Japan’s Tsunami

I’m sure like me you have watched the horrific destruction and devastation caused by the recent earthquake and subsequent Tsunami in Japan.
Once thriving towns have become junk yards of mangled cars and smashed up homes. Busy, noisy communities have become silent as survivors sit helpless among the carnage and wreckage. The only sense of order are the erected poles with red flags marking the place of another loss of life.
Watching these images from the safety and security of my own living room, makes it all very surreal. It’s more like a scene from the Hollywood blockbuster ‘The Day After Tomorrow’. I can’t take it in, I’m struggling to comprehend what has taken place. As every new image and breaking footage hits the screen I am left numb, lost in thought that maybe  it never happened.

The people of Japan we have been told are a resilient people. They face on average twenty natural disasters a year, from hurricanes to tornadoes, smaller earthquakes and crashing waves. Each time they have stood strong, each time they have got up – this time over ten thousand will never get up and thousands more will never recover.
The wave unleashed by a massive earthquake one hundred and twenty kilometres off the coast crashed into Japan, throwing cargo ships into the air like a plastic toy. Unannounced, it swept over unsuspecting children on their way home from school, collecting homes and cars in a flood of debris that smothered and swallowed everything in it’s path.

How do I, how do we respond to this?

Well perhaps the easiest thing to do is to push the questions to the back of our minds, mentally block it from our thinking, not allowing it too close because of where it may take us.
As difficult as it is I think it is right and good to process these things, to allow God and his word to shape and direct our thinking that will in turn lead us to how we should respond.

God and the Tsunami

To help us process all that has happened we must see God’s place in all of this.

Natural disaster.
Many see this recent event as just another ‘natural disaster’. It’s nothing more than the working out of impersonal fixed meteorological or geological laws. The forces in nature are just random events that just happen and if you are caught up in it you are just unlucky.
If there is a God he is seen as an absent minded professor who has set up an experiment but has long since left the room. What we see is just nature doing what it does.

But the bible is clear to tell us that God has set up these ‘natural’ laws. God has not only created the world he sustains it and provides for it. ‘He set the earth on it’s foundations; it can never be moved… He makes springs pour water into the ravines….He makes grass grow for the cattle….These all look to you.. (Psalm 104). God is present and active in keeping the world the way it is.

Satan’s attack.
For others it is seen as nothing more than the attack of Satan. Behind every disaster and evil stands the work of the devil. God is good and God made a good world – this is the work of the enemy.
Indeed the bible does attribute much to Satan. In fact the book of Job tells us that Satan was behind the natural disasters that wiped out his family. ‘The Lord said to Satan ‘very well then, everything he has is in your hands… .’ What followed were disasters not unlike what we see on our screens today. Fire (Most likely lightening) and a strong wind (Hurricane?) wiped out his sons and daughters. Later we read that Satan went out and afflicted Job with sores (2v7), so it’s true the Tsunami could be Satan’s attack.

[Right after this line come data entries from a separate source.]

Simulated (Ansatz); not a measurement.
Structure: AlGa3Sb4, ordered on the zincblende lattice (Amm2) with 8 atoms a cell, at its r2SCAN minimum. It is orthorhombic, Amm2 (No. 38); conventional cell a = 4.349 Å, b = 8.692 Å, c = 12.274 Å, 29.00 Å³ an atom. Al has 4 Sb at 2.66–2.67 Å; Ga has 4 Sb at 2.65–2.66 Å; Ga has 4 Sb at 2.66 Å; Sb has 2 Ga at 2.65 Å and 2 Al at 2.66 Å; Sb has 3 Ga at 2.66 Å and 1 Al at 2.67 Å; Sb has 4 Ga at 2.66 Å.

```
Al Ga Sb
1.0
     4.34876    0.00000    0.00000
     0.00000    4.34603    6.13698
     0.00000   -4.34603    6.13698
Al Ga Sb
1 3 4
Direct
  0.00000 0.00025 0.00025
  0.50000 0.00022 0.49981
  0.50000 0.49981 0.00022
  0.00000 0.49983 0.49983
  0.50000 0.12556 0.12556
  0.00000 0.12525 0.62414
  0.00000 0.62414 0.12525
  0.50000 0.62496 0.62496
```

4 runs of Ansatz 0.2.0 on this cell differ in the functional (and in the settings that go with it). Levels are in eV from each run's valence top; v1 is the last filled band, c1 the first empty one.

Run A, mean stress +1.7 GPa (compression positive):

But a more careful reading of Job and we discover that Job does not attribute these things to Satan but to God.
‘The Lord gave and the Lord has taken away’ (1v21) ‘Shall we accept good from God and not trouble?’ (2v10). In all of these things Job did not sin by charging God with wrong doing (1v22).
So while Stan may have a part to play God is seen to be the one at work weather it is good or trouble.

God ordained.
The bible makes the case that God is not only creator sustainer and provider, he is not only sovereign over Satan, he is behind every act and event in this world.
For many this proves to be a difficulty – how can we bring God into this disaster? How can we attribute such destruction to God? While the questions are real and true, and while there is no easy answer it seems Job finds greater comfort and hope in knowing that God is in it.
At the end of Job (Chapter 37) his friend Elihu comforts him with these words (and note God’s active role in these things) ‘He unleashes his lightening beneath the whole earth’ He says to the snow fall on the earth, The breath of God produces ice, He loads the clouds with moisture..At his direction they swirl around the earth to do whatever he commands them.’
As we see the events of the earthquake we have to say that God caused the earth to move, God set the wave in motion. God is not only in control but God has caused it.

Scripture throws things at us that we find difficult and hard, we read something like
Isaiah 45v7 ‘I form the light and create the darkness, I bring prosperity and create disaster; I, the Lord, do all these things.’ But rather than ignore them we need to wrestle with them submit to them and in humility bow before him.
We are not God we do not understand his ways: ‘The Almighty is beyond our reach and exalted in power; Therefore, men revere him, for does he not have regard for all the wise in heart?’ (Job 37v23-24)

If we are wise we will let God be God, we will worship him in the midst of trouble and disaster and we will humbly ask him to teach us how we should respond.